I'm not one to write extensively about movie trailers. Though seductive, and often artfully created, they are, after all, teases. And all too often, tedious, loud, inane teases. Or worse, false advertising.
But every once in a while, a trailer will come along that gets to me -- socks me in my soft underbelly and actually makes me think. Or worry. Or dread. Or experience something that I'm not even sure I can articulate. And why should I? I haven't watched the movie yet. Such is the case with David Fincher's haunting two and a half minutes on Facebook -- The Social Network.
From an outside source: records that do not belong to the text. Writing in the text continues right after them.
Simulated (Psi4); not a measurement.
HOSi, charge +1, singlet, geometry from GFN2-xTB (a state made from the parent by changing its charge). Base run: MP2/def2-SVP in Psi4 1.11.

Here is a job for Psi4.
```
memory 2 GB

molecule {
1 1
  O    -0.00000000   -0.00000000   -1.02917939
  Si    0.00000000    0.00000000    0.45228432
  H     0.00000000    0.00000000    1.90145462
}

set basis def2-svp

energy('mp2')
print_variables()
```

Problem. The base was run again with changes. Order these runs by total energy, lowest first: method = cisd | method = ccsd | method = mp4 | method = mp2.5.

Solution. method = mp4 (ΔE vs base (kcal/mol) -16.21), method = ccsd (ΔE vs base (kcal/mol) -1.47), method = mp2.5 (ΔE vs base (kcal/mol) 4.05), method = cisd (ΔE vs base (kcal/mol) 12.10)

Just as Fincher's superb, salient Fight Club (more so than Chuck Palahniuk's own novel) was darkly humorous, cynical and heartbreaking enough to reveal, within its own time, that the New World Order created by Tyler Durden/insomniac Jack can lose control of itself, The Social Network, trailer alone, makes me wonder about Fight Club's assertion of impotence, desolation and delusion. The impotence of losing one's soul. Or power. Or uniqueness ("I wish I was special"). Or trying to retrieve/dominate it all. In the case of Fight Club, finding yourself was via fist to face. Sweaty, bloody, I want-to-throw-my-desk-at-my-boss releases of rage, submerged eroticism and quick stop enlightenment. But before Facebook even existed, Fincher revealed fearless leader Tyler Durden was a false creation. An avatar in one man's mind.


If I'm in a certain kind of mood about the world and my life, this trailer makes me overwhelmingly sad -- sitting directly in my era and sad about it. As if we're all embracing Big Brother. It makes me want to hide. It makes me realize I do hide. And reveal. And then hide again -- unhealthily wishing I could always sit in the house Daniel Plainview built -- alone -- drinking my milkshake. Or your milkshake, holding out hope that Warren Oates will arrive to whisper sweetly in my ear, "Lighten up, Francis."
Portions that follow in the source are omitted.